Our ambitious transatlantic project, a collaboration between the MPIWG Department I group “Knowledge in and of the Anthropocene,” Berlin’s Haus der Kulturen der Welt, and a host of academic, artistic, and community partners in the United States, recognizes this need. Over the course of one year a combination of field-based research projects, public forums, educational events, and online materials interrogates the entire Mississippi River watershed as a critical zone of long-term human-environment interaction and recently accelerating transformations.
The Mississippi River Basin comprises almost 40 percent of the landmass of North America. Today, the river acts as a corridor for industry, agriculture, and trade. Its path and flow are a product of twentieth-century hydraulic engineering. In a territory burdened with racial legacies and social conflict, this hydrosocial system is increasingly threatened by catastrophic failure as a result of twenty-first-century climate change and associated weather extremes. Biodiversity loss, land degradation, sediment-starved loads, and petrochemical contaminations place increasing pressure on ecosystems and impose systems of social and environmental injustice. The Mississippi is a model for grasping the Anthropocene both in situ and globally, a specific geographical system and window into the world’s future. It exemplifies local topography as much as it extends toward a global topology of Anthropocene dynamics.
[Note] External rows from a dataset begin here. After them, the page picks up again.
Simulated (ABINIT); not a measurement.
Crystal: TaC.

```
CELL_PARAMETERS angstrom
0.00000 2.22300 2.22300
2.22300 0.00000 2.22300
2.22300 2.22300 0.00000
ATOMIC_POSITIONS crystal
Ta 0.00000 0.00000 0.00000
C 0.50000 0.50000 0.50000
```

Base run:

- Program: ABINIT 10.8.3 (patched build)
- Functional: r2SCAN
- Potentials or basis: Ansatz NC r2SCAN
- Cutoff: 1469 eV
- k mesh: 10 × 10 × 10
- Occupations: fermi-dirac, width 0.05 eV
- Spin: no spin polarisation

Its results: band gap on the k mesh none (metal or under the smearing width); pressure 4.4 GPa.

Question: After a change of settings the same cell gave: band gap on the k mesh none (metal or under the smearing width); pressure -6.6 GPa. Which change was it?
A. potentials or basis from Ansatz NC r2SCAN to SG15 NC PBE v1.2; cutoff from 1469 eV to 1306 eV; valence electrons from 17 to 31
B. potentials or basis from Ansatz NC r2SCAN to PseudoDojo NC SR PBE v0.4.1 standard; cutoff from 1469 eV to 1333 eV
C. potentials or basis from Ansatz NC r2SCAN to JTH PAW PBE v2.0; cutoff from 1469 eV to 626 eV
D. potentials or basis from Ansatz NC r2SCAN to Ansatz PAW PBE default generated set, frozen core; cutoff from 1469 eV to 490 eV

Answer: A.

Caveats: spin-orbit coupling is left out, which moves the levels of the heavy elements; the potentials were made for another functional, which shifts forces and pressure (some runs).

A Transdisciplinary Framework for Researching the Mississippi
In our one-year project, five “Anthropocene River Field Stations” cover regions along the river, bringing local and international teams of scientists, artists, activists, and experts together to investigate site-specific material and historical conditions. Meanwhile, an “Anthropocene River School” links this distributed research to collaborative teaching exercises both online and onsite. In fall 2019 a group of students and researchers will take an “Anthropocene River Journey” largely by canoe, connecting research sites from the Headwaters down to the Gulf of Mexico, and carrying insights downstream. Finally, a one-week “Anthropocene River Campus,” held in New Orleans, will mark the climax of the project, informed and leveraged by the research work of the Field Stations. Throughout this whole period, the project and its findings will be presented and discussed on a tailor-made online platform.
Field Station St. Louis
In March 2019, around 60 project members traveled to St. Louis, Missouri to investigate one of the Field Stations in America’s Heartland. Part of a constellation of “rust belt” cities stretching across the Midwest, deindustrialization has cast the city as one of North America’s most economically depressed and dangerous places. Across the river, the flood plain of the American Bottom reveals layers of historical sediment, a “site of the social and spatial systems of pre-contact Native Americans, nineteenth-century industrial expansion, twentieth-century infrastructural consolidation, and twenty-first-century ecological precarity,” in the words of landscape architects and artists Jesse Vogler and Matthew Fluharty.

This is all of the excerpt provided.